Every married man is joined to a person more complex than a NASA space shuttle. Besides the fact that the human brain is infinitely more complex than anything else known to man, it’s also had several decades of outside influences by the time a woman marries.
Think of all the things that could’ve influenced your wife in her developmental years: praise and criticism, wealth and poverty, health and sickness, a large or a small family, school experiences, sexual experiences, intelligence, abuse, self-image, male and female role models, models of marriage. The list goes on and on.
Every woman’s life map is different. As a result, no two women are alike. Wouldn’t it be nice if husbands and wives, on their wedding day, in addition to exchanging rings and vows, could hand each other a book titled My Life So Far? And in it would be a closing chapter entitled ‘How to Meet My Needs.’
But this doesn’t happen. So what can you do? How can you begin by better learning your wife’s needs? The best place to start is simply by asking.
If you have a track record of insensitivity, you’ll need to start this process with an apology and a sincere request for connection. Tell your wife you want to know her and begin asking questions’about herself, her hopes, desires, dreams, and fears. Her world may just open up to you, if you’d only ask for entrance.
We all have inherent weaknesses that make us vulnerable to particular kinds of sin, don’t we? That means something that’s a snare for one man may be completely harmless for another. But one thing we all have in common is that we each must accept responsibility for ourselves. That means you need to guard against anything that exploits our weaknesses and provides a situation where it will be easy for you to stumble into sin.

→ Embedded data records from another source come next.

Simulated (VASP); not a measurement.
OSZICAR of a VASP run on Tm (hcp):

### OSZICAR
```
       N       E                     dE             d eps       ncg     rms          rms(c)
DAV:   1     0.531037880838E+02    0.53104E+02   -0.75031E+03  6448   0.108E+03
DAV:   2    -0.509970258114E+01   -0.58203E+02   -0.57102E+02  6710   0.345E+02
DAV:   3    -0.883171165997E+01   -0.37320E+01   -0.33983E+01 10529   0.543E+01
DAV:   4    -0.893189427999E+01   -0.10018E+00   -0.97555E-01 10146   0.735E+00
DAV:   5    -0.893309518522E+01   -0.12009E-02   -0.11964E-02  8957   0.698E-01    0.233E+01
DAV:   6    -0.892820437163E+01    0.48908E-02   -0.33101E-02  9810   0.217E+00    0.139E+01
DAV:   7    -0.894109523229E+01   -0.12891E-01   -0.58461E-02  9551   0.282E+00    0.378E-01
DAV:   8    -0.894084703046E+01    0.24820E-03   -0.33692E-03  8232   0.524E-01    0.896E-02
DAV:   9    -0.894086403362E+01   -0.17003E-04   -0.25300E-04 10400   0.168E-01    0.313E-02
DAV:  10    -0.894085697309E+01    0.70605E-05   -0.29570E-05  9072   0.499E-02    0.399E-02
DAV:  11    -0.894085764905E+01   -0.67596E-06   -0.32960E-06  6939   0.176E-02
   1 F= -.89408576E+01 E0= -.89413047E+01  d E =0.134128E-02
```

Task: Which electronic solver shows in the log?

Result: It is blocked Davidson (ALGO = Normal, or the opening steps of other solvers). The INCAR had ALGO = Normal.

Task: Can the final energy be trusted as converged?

It’s a mistake to think that temptation only exists outside of us. Problems happen when things outside of us stir up and stimulate dispositions already resident within us. James 1:14-16 says, ‘Temptation comes from our own desires, which entice us and drag us away. These desires give birth to sinful actions. And when sin is allowed to grow, it gives birth to death. So don’t be misled.’
Men, part of taking responsibility for your own sinful desires means you need to identify and avoid locations, situations, or people that trigger temptation. It’s not always easy. Often such things seem innocent enough, and sometimes they’re things in which we find comfort’or escape.
But as difficult as this may be, it’s essential that you know yourself and your weaknesses well enough to know what is dangerous, what is harmful, and what is simply a waste of your time and energy. You’ll avoid a lot of grief and pain simply by avoiding those things that provide the opportunity and occasion to stumble.
Do you ever feel intimidated when you’re in the presence of a woman? It’s important to examine the situation when you’re feeling anxious or unsettled. If your desire or need to lead and provide isn’t being met, it’s probably best to keep those feelings in check.
If you’ve been negative, critical, withdrawn, judgmental, self-pitying, angry, or anything less that supportive and appreciative when in the presence of a successful woman, you need to completely change your attitude. It’s clear that God has gifted women with incredible talents and abilities. If we men are not mature enough to recognize and celebrate those gifts, then we’re the ones at fault.
At the same time, you must recognize and celebrate your own instincts to lead and protect and look for appropriate opportunities to do so, and look for opportunity to discuss this with your successful wife. The apostle Paul exhorts husbands and wives to ‘submit to one another out of reverence for Christ.’
I encourage you to examine your relationships with the women in your life. Many men confess to feeling intimidated by women. So ask yourself, What do I do when I see competence or confidence in a woman?And remember, we are diverse, yet unified; different in gender, yet the same in humanity; we should be more confident and competent together than apart!